About Agriculture Infrastructure Fund (AIF) Scheme:
- It is a Central Sector Schemewhich was launched in 2020.
- Objective: The scheme shall provide a medium- to long-term debt financing facility for investment in viable projects for post-harvest management infrastructure and community farming assets through interest subvention and financial support.
- The duration of the Scheme shall be from FY2020 to FY2032 (10 years).
- Who is eligible?
- Primary Agricultural Credit Societies (PACS)
- Marketing Cooperative Societies
- Farmer Producers Organizations (FPOs)
- Farmers
- Self Help Group (SHG)
- Joint Liability Groups (JLG)
- Multipurpose Cooperative Societies
- Agri-entrepreneurs and Startups
- Central/State agency or Local Body sponsored Public-Private Partnership Projects.
- Exclusions: Public Sector Undertakings (PSUs) are not directly eligible under the scheme, but projects sponsored by them under PPP are eligible.
- All scheduled commercial banks, scheduled cooperative banks, Regional Rural Banks (RRBs), Small Finance Banks, Non-Banking Financial Companies (NBFCs), and National Cooperative Development Corporation (NCDC) may participate to provide this financing facility.

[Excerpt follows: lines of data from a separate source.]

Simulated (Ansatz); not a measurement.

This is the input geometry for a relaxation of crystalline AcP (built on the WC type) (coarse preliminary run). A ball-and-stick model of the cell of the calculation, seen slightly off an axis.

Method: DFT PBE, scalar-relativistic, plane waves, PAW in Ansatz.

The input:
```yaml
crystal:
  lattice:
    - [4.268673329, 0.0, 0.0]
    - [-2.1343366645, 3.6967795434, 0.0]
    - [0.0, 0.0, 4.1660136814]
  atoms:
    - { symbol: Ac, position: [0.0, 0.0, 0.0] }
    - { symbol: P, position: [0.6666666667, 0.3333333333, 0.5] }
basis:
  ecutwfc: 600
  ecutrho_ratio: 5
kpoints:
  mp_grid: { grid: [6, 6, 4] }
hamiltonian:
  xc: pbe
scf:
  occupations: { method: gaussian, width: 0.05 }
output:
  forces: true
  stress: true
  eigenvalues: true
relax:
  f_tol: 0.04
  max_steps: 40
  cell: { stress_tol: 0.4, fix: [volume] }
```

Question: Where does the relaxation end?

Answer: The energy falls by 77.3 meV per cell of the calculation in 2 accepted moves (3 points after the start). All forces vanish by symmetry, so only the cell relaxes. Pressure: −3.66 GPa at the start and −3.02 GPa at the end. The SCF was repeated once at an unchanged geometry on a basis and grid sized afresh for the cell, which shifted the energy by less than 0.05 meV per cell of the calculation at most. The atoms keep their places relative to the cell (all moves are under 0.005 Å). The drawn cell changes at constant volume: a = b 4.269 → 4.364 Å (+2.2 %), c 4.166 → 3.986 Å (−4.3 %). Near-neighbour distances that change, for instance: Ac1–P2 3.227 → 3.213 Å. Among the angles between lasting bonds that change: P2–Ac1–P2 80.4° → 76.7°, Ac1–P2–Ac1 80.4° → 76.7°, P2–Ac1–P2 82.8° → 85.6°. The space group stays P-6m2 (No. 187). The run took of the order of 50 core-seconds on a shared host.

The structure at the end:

- If required, need-based refinance support will be made available by NABARD to all eligible lending entities, including cooperative banks and RRBs, as per its policy.
- Features:
- All loans up to a limit of ₹ 2 crores under this financing facility will have interest subvention of 3% per annum. This subvention will be available for a maximum period of 7 years.
- An applicant can put up to 25 projects in different locations, and each of such projects will be eligible under the scheme for a loan upto ₹ 2 crore.
- This limit of 25 projects is applicable to private sector entities, such as farmers, Agri entrepreneurs, and start-ups.
- This limitation of 25 projects will not be applicable to state agencies, cooperatives, national and state federations of cooperatives, FPOs, federations of FPOs, SHGs, and federations of SHGs.
- Multiple projects in one location are also eligible with an overall cap of ₹2 crore.
- Under the scheme, it is mandatory for borrowers to contribute at least 10% of total project cost, irrespective of available capital subsidy.
- The moratorium for repayment under this financing facility may vary, subject to a minimum of 6 months and a maximum of 2 years.
- 24% of total grants–in–aid under the scheme should be utilized for SC/ST entrepreneurs (16% for SC and 8% for ST).
- Besides this, lending institutions would ensure adequate coverage of entrepreneurs belonging to women, and other weaker sections of society may be provided loans on a priority basis.
- Credit guarantee coverage will be available for eligible borrowers from this financing facility under the Credit Guarantee Fund Trust for Micro and Small Enterprises (CGTMSE) scheme for a loan up to Rs. 2 crores. The fee for this coverage will be paid by the Government.
- In the case of FPOs, the credit guarantee may be availed from the facility created under the FPO promotion scheme of the Department of Agriculture, Cooperation & Farmers Welfare (DACFW).